It always felt a long winded way to find stuff or was that the "sponsored content" we get now?

dredmorbiusabout 4 hours ago
Yahoo was originally "Yet Another Hierarchical Officious Oracle", and earlier "Jerry and David's Guide to the World Wide Web". A key position at the company was a librarian who help establish and slot links into that hierarchy, and some early press addressed this and the obvious future role of library science in online content management. Don't believe all forward-looking speculation you read. (Or backward-looking reminiscences, for that matter.)

DMOZ was another such classification, originally launched by Mozilla and run for a time by AOL, though it closed in 2017, discussed on HN at the time <https://news.ycombinator.com/item?id=13762362> and <https://news.ycombinator.com/item?id=13759032>.

These were both useful and limited. Useful because early Web content-based search sucked. Altavista was the best of the bunch to my recollection, and only launched in late 1995. Google came along in (late?) 1997 and blew everyone away, I was using it by 1999. There were "sponsored content" directories, but those tended not to gain much traction as they were so obviously inferior in quality. The main directories generally avoided this taint.
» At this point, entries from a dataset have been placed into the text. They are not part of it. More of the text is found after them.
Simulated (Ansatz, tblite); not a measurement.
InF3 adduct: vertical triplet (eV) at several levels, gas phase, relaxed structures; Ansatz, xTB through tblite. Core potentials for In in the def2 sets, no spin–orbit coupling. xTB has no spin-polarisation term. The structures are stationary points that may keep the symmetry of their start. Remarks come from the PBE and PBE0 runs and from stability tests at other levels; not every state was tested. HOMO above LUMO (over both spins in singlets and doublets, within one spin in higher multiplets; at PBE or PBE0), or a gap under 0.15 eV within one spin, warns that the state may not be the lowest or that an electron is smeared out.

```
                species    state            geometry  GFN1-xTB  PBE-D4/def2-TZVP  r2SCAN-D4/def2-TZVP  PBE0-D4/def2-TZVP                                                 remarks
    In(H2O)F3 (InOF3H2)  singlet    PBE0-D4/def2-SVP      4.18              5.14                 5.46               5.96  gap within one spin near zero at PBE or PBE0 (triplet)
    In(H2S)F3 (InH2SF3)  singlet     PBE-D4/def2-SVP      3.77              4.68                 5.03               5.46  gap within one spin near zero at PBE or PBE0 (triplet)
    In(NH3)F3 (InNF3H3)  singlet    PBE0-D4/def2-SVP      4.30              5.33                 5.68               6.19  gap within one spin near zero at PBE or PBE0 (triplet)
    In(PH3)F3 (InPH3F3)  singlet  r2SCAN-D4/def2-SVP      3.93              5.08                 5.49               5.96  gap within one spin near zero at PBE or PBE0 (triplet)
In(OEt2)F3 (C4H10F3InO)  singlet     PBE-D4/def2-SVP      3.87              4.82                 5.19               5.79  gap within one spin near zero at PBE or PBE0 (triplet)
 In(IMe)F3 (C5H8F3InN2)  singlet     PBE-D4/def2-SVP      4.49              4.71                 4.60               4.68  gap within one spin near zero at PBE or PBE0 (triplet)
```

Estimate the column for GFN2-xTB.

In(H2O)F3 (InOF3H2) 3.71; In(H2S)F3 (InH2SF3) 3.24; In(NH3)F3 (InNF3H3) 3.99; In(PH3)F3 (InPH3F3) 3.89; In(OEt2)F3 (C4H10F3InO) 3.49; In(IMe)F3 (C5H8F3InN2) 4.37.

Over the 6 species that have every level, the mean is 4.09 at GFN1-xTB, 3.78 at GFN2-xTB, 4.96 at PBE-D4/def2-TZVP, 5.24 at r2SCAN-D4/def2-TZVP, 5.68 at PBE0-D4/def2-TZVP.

The Web was far smaller, far less commercial, much less dynamic (editable / user-contributable sites were extremely rare, blogs barely existed), and pretty eclectic. Organising by category pretty much worked, as content evolved slowly, the total space was relatively small, and highlighting the Really Good Stuff was both useful and tractable. Today that's fairly intractable, though directory-like organisation might be seen in, say Wikipedia or some similar projects.

<https://en.wikipedia.org/wiki/DMOZ>

There are still several online directories, some general, many specialised:

<https://en.wikipedia.org/wiki/List_of_web_directories>

romanhnabout 8 hours ago
Absolutely. Yahoo started out as directories, long before it added a search engine. They were a much better way to discover new corners of the internet (sorta like looking at a list of subreddits today). Web rings was another one. Internet was new, so it was always fun to surprise yourself with something different. Search engines were crap and would normally be used to look for something specific rather than discovery, which I guess hasn't changed.
kristopolousabout 16 hours ago
I was hoping it was an index of pages with last-modified http headers prior to a certain date.